According to the LA Times’ Borzou Daragahi:
Hard-line supporters of President Mahmoud Ahmadinejad employed the nation’s judiciary against two major moderate political parties in their boldest attempt to excise Iran’s reform movement from the political scene.
The prosecution at the fourth session of an extraordinary legal proceeding, derided by international and domestic legal experts as a “show trial,” put a severely disabled reformist leader on trial and urged the judge to outlaw the Islamic Iran Participation Front and the Islamic Revolution Mujahedin Organization, two pillars of the reform movement that took control of the country’s presidency and parliament during a liberal era that began in the late 1990s and ended earlier this decade.

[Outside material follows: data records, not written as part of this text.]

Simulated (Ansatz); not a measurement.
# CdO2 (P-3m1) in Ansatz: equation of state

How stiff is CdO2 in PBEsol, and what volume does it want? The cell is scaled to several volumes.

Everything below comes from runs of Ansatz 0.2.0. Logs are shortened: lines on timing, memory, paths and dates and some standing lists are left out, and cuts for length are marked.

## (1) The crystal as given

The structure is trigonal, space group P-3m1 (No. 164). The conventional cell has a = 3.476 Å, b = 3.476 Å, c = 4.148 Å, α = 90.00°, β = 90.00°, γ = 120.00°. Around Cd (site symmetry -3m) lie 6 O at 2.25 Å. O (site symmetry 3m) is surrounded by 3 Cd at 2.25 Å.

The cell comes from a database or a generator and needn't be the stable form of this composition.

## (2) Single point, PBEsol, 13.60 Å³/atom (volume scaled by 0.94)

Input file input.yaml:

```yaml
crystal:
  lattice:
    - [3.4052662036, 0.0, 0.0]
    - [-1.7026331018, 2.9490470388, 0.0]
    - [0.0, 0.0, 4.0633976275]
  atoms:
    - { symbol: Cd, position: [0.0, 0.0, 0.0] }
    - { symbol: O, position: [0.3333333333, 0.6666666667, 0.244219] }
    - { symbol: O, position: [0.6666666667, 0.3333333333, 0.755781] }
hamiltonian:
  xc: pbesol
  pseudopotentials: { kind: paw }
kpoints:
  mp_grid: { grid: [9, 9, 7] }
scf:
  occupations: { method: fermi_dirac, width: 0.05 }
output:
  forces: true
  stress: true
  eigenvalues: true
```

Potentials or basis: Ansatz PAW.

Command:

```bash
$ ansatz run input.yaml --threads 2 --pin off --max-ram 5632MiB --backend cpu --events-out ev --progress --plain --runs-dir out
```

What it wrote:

That the ruling conservative hard-liners are using the judiciary to not only clamp down on the opposition, but to rig Iran’s democracy by banning leading opposition figures and parties from the political process, is widely reported as fact in the international media. Opposition leaders within Iran say the government is using the trials as a means to capitalize on what they say was a fraudulent election process designed to override the votes of ordinary Iranians.
The Iranian system of democracy has come under unprecedented scrutiny in the the months since the vote of 12 June 2009, as its complex layering of direct and indirect democratic structures is implicated in the jockeying for power among leading clerics and politicians. Iran’s constitution is very explicit in guaranteeing the right to free assembly and to free speech, both of which are being treated by the current government as threats to the republic.
The constitution is also explicit in specifying that even the supreme leader is equal before the law, just one citizen among all. And, the constitutional process specifies that the supreme leader serves at the suffrage of the Assembly of Experts of Qom, a group of leading clerical intellectuals who determine the moral and theological fitness of an individual to serve in that post, equivalent to head of state. The Assembly of Experts is headed by Ayatollah Khamene’i’s arch-rival, the Ayatollah Akbar Hashemi Rafsanjani, himself a former president.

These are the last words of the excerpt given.